There are at least 80 movie theaters scattered across Chicago, but not a single one of them is located in Englewood, the very real neighborhood at the center of Spike Lee's Chi-Raq.
Chi-Raq is Lee's retelling of Aristophanes' Lysistrata, the story of a Greek woman who plots to end the Peloponnesian War by convincing the women of Athens to go on a citywide sex strike. The film replaces ancient Greece with modern-day Chicago and the two warring Greek states are reimagined as two gangs.
The Spartans, led by local rapper Chi-Raq (Nick Cannon,) and the Trojans, led by the one-eyed Cyclops (Wesley Snipes) do battle with one another on the streets of Englewood while Lysistrata (Teyonah Parrish) fights to spread her message: "No piece, no pussy." The film's title borrows its controversial title from the monicker the city of Chicago has gained in light of a record-breaking number of shootings and gun-related deaths.

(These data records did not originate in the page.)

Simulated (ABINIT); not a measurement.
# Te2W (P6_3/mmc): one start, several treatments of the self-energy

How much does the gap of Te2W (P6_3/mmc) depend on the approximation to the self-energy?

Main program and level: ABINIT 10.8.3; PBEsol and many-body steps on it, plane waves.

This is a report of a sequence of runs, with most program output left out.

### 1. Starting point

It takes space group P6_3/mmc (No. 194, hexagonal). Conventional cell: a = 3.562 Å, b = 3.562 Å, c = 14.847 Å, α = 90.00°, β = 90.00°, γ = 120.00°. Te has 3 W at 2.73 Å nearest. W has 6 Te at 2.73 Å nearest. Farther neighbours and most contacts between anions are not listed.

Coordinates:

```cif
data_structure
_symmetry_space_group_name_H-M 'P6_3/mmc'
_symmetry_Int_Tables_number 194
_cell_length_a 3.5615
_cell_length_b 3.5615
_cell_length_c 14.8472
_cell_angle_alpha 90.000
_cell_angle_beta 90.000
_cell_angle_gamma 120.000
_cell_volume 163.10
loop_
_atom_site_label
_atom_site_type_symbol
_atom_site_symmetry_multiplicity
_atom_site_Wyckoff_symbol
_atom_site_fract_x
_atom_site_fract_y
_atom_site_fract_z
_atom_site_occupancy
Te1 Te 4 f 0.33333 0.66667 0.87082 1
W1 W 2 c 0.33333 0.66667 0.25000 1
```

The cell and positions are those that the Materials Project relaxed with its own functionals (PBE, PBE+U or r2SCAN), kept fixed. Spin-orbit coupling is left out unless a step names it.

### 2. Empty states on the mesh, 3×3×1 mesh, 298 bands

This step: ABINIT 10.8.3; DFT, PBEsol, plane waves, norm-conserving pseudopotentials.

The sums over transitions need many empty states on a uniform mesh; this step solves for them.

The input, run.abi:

Lee's movie has drawn praise and criticism alike for being one of the director's most stringing piece of agitprop in years. Though many critics are praising it for being an artful, raw addition to the long line of black productions of Lysistrata, many Chicagoans themselves have expressed dismay and outrage that Lee would superimpose the satirist play onto real-world violence that plagues Chicago.
Seemingly left out of this conversation, however, are the actual residents of Englewood, which Chi-Raq substitutes for Lysistrata's Athens. Put frankly: people living in Englewood can't actually see the film in their neighborhood because there aren't any theaters for them to go to. Considering that similar problems plagued the release of Straight Outta Compton, it would appear that history, unfortunately, is repeating itself.
As Vocativ points out, the decline of manufacturing jobs coupled with widespread white flight drained Englewood of much of its economic resources and residents that would attract businesses to set up shop. The result, in terms of viable movie theaters, is a virtual desert for movie goers.
While access to movie theaters isn't nearly as important as easy access to fresh food, stable housing, and education (all problems plaguing Englewood,) there's something to be said for giving the neighborhood's residents a chance to participate in a broader cultural conversation about them.